Thanks to some sage advice from technology recruiters, partners may want to rethink their current hiring strategies and/or augment them with those from the pros to improve their odds of success in today's war for talent.
It's important that partner firms understand that the IT hiring process is exactly that, a process. There are several phases to it, including setting qualifications, recruiting, interviewing, making an offer and onboarding, and each deserves a partner’s full attention.
The process starts with the job description. It should include a clear description of what the new hire will be doing on a daily basis.
Think beyond technical skills and elaborate. For example: What specific skills sets are you looking for? What experiences are you looking for? What are the expectations, day in and day out? Are you looking for someone to work remotely or do you want someone who's going to spend 80% of their time in the field? Are you looking for someone to do presale architectural work primarily or delivery/ongoing support work, and so on?
"You have to have a solid understanding of the job requirements that you're looking to fill so that you find the right candidate to fill that position," said Todd Billiar, director of channel sales with VAR Staffing, a division of Apollo Staffing located in Richardson, Texas.
Todd Billardirector of channel sales, VAR Staffing
A big mistake hiring companies often make is not distinguishing between skills and talent, or they seek the "perfect fit." Advice from the pros: Expand your thinking.
"Part of what draws technical individuals is the ability to learn new things and to learn about new technology. And that doesn't mean they'll have all the skills," said Wayne Rampey, CEO of Apollo Staffing, which is also based in Richardson.
Many hiring companies lack the ability to assess talent and critical-thinking skills. "A candidate may have 80% of the experience a company is looking for and they may lack the other 20%, but that 20% is likely to be the most interesting thing about the job candidate," he added.
In other words, most job candidates aren't looking for a lateral move; they're looking for growth and that growth lies in the 20%.
Shravan Goli, president of New York-based IT job website Dice, agrees. "Tech pros want to work on the latest and greatest: the cool stuff. They want to solve problems, architect next-generation solutions, for example."
Michael Drake, founder and CEO of 10-year-old MasterIT, a Memphis, Tenn.-based managed services provider (MSP) with a project-based consulting arm, is all too familiar with how difficult it is to find good talent. "It's one of the biggest challenges in our business," he said. Engineers, in particular, are very transient people, he noted.
MasterIT, he said, improves upon average industry retention rates by offering engineers a career path, but that doesn't stop superstars from leaving for greener pastures or IT recruiters from plucking them away.
So, MasterIT is relentlessly in pursuit of engineers. "We interview people every week whether we have a job opening or not," said Drake, who added that the company keeps a virtual bench of people to hire from at any time, a discipline the company has to maintain. MasterIT has 30 employees. The company works with Robert Half Technology to find engineers.

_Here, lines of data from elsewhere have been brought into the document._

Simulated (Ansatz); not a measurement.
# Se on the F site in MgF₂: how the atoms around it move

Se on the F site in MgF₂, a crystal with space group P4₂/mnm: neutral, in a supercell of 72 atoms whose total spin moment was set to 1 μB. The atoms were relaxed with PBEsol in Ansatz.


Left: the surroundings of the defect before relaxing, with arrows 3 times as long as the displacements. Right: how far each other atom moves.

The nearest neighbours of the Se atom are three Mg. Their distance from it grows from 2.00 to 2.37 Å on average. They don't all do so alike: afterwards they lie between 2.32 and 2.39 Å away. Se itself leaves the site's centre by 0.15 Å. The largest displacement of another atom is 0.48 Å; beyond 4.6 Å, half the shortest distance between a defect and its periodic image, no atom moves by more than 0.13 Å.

Recruiting pros agree that, today, IT hiring companies have to sell themselves to the job candidate. Ultimately, companies looking to attract the best in talent must be able to articulate the vision and culture of the company, and the opportunity.
Billiar gave some dialogue for value-added resellers (VARs) to try on to sell the opportunity: "Hey, you're going to be doing everything you're doing today, but we own our own data center, we have a 24/7 NOC, we have a configuration facility where we can do customized deployments, we're a Cisco and Juniper shop and we can get you cross-trained in those as well."
Today, many partner companies are transitioning the business beyond on-premises work to cloud and cloud services. IT hiring companies can use this to their advantage. Be sure to elaborate on how the company is expanding its horizon. For example, tell the job candidate if you will be more open source or more agile, or if you will create an environment that fosters collaboration and innovation among employees.
Goli suggested that companies organize events, such as coding challenges, hackathons and meet-ups with peers, or bring in a trusted authority to speak to the team. "Help project your company in a different light for current employees as well as for those you want to attract," he said.
Today, a company's social media presence and website play big roles in the hiring process and getting candidates in the door. Savvy job candidates check out a prospective employer's social media accounts and website when they're evaluating potential jobs.
"[The company website is] a place where the hiring company can sell the environment, the opportunity and the culture," Billiar said.
He suggested posting interviews with current employees who can shed light on their jobs and why they stay with the company, information about contract wins, etc.
At the same time, IT hiring firms may try aggregating data from sites where technical professionals hang out, such as Twitter, Reddit, Dribbble or Xing, for example. "It's not just about understanding a candidate's experience and skills; it's also about their passion, interests, viewpoints and hobbies," said Goli, who added that armed with this kind of information, companies can engage with job candidates at a different level.
MasterIT considers it vital that a job candidate be a good match for the company's culture, according to Drake. "We learned that if people don't fit into the culture, one of two things will happen: The team will run them off or they will self-eject," he said.
Industry experts agree the interview process is often bogged down by too many rounds of interviews. And, they say, there's too much lag time in providing the candidate with feedback. First impressions are everything so it’s important to keep the process on time and on track. Also, keep the interview process consistent for an apples-to-apples comparison of candidates. Make sure to assess critical-thinking skills and not only a job candidate's "technical testosterone," as Rampey called it. "See how a job candidate responds to problem solving," he suggested.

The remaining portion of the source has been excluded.